Re: [kernel-hardening] Re: [PATCH v4.1 07/10] x86: narrow out of bounds syscalls to sys_read under speculation

Andy Lutomirski <luto@xxxxxxxxxx> · Sun, 21 Jan 2018 18:23:59 -0800

On Sun, Jan 21, 2018 at 6:04 PM, Linus Torvalds
<torvalds@xxxxxxxxxxxxxxxxxxxx> wrote:
> On Sun, Jan 21, 2018 at 5:38 PM, Andy Lutomirski <luto@xxxxxxxxxx> wrote:
>>
>> 3. What's with sbb; and?  I can see two sane ways to do this.  One is
>> cmovaq [something safe], %rax,
>
> Heh. I think it's partly about being old-fashioned. sbb has always
> been around, and is the traditional trick for 0/-1.
>
> Also, my original suggested thing did the *access* too, and masked the
> result with the same mask.
>
> But I guess we could use cmov instead. It has very similar performance
> (ie it was relatively slow on P4, but so was sbb).
>
> However, I suspect it actually has a slightly higher register
> pressure, since you'd need to have that zero register (zero being the
> "safe" value), and the only good way to get a zero value is the xor
> thing, which affects flags and thus needs to be before the cmp.
>
> In contrast, the sbb trick has no early inputs needed.
>
> So on the whole, 'cmov' may be more natural on a conceptual level, but
> the sbb trick really is a very "traditional x86 thing" to do.

Fair enough.

That being said, what I *actually* want to do is to nuke this thing
entirely.  I just wrote a patch to turn off the SYSCALL64 fast path
entirely when retpolines are on.  Then this issue can be dealt with in
C.  I assume someone has a brilliant way to make gcc automatically do
something intelligent about guarded array access in C. </snicker>
Seriously, though, the retpolined fast path is actually slower than
the slow path on a "minimal" retpoline kernel (which is what I'm using
because Fedora hasn't pushed out a retpoline compiler yet), and I
doubt it's more than the tiniest speedup on a full retpoline kernel.

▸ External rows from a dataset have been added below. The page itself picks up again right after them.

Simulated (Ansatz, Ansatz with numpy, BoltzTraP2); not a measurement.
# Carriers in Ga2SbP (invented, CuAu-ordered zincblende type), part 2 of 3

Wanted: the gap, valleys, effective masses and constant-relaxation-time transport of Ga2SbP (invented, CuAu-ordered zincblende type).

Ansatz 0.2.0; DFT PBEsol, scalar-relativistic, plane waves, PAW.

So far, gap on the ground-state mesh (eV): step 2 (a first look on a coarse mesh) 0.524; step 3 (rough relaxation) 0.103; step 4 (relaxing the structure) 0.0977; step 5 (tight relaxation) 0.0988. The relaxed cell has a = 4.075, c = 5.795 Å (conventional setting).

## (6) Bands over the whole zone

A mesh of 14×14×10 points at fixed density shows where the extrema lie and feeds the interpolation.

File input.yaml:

I've read a bunch of emails flying around saying that retpolines
aren't that bad.  In very informal benchmarking, a single mispredicted
ret (which is what a retpoline is) seems to take 20-30 cycles on
Skylake.  That's pretty far from "not bad".  Is IBRS somehow doing
something that adversely affects code that doesn't use indirect
branches?  Because I'm having a bit of a hard time imagining IBRS
hurting indirect branches worse than retpolines do.